TA Leaders: Your Candidates are a Reflection of You!
Posted by The O'Connor Group on December 18, 2020
Talent Acquisition (TA) professionals are tasked with presenting clients and/or hiring managers (HM) with a diverse and qualified applicant pool. Although a recruiter can tell a lot about a candidate through their resume and initial phone screen, it is sometimes very hard to predict subsequent interview performance. The candidates presented to a HM and their interview performance is a reflection of the TA professional who submitted them. Although interview preparation may seem like a formality, it is a critical step for the candidate, recruiter, and hiring manager. Therefore, it is essential for TA professionals to have a process in place to make sure candidates are as prepared as possible for their upcoming interviews.
Although more time may be spent with people new to the market (recent graduates and those returning to the workforce) a recruiter should not assume that the level of professional career experiences a candidate has correlated to interview experience. Take for instance a seasoned professional who has years of experience on their resume and has been with the same company for that entire period. A recruiter may feel this candidate is a “slam dunk,” the lack of recent interview experience can prove costly during the interview, and in turn, may lead to an offer not being extended and/or an unhappy hiring manager who feels their time was wasted by an unprepared candidate.

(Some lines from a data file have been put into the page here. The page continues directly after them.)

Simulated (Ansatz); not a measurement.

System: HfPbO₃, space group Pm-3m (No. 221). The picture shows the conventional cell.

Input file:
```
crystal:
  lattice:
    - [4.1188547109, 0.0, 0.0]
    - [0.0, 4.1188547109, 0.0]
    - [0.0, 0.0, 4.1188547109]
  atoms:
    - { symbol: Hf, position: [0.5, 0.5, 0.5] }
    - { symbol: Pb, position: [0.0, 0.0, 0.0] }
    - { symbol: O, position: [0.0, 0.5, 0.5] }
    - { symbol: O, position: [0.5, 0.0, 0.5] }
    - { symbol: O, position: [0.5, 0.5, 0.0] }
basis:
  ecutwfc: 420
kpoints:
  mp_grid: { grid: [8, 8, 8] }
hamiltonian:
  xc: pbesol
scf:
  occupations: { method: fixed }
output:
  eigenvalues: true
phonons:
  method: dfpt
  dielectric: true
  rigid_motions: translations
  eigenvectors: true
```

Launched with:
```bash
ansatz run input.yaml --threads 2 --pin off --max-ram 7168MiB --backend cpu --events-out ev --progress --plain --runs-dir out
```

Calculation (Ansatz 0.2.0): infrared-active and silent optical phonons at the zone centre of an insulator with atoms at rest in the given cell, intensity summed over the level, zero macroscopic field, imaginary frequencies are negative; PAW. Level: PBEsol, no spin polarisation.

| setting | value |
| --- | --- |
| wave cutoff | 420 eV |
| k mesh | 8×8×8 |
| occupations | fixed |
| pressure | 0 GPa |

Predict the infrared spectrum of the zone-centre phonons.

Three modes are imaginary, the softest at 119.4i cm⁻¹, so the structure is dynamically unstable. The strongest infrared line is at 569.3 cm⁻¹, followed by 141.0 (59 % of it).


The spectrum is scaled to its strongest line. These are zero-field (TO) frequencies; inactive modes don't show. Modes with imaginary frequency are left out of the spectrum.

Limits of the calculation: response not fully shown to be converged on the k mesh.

Proper interview preparation may differ depending on the candidate; however, it should include the following points:
- Confirming the basic logistics of the interview
- Address of company (If in-person interview)
- Phone number and technology confirmation (If it is a phone screen or virtual)
- Confirming the time and time zone is correct for all parties
- Basic Interview reminders...Do not take any of these items for granted!
- Reminding the candidate about wearing professional attire
- Reminder about being early (not too early) to the interview and knowing the route they will take to get to the interview if it is in person
- Zoom or Virtual interview protocol (Wearing professional attire even for a Zoom)
- Test microphone, video, proper screen placement, lighting, and background
- Background noise and cell phone signal (Being somewhere where call quality is strong)
- Overview of the company including culture
- Make sure the candidate has done their homework and is well versed in what the company does, its products, etc.
- Overview of the Hiring Manager and specific department
- A general overview of the HM and their professional background
- The leadership style of the HM and their expectations of employees
- Style of the interview the candidate can expect i.e. conversational interview or strictly Q and A
- A mock interview segment where you can listen to the candidate’s articulate answers
- Evaluating and coaching the candidate’s presence: body language, eye contact, the pace of talking, etc.
- Making sure the candidate is clear and answers the actual questions being answered.
- Making sure the candidate articulates their value proposition to the company.
- Making sure the candidate is using examples from past experiences to answer questions when relevant and appropriate.
- Follow up questions the candidate should be asking.
- Addressing how to answer a compensation question.
- Closing out the interview properly.
- Sending a “thank you” to the Hiring Manager and all other interviewers.
There is no doubt that the preparedness of candidates is a direct reflection on the TA professional who has submitted the candidate to move forward in the process. In addition to building your credibility with Hiring Managers, you are also building your company brand with candidates and showing that you care about their success as well. In short, it is a “win-win” for all involved. We can't always control what happens in the search process, but we can control how prepared our candidates are in the process and our clients will find amazing value in this!
This information is provided for informational purposes only and should not be taken as legal advice. The O’Connor Group makes no representations as to the completeness, suitability, or validity of any information contained herein and will not be liable for any errors or omissions.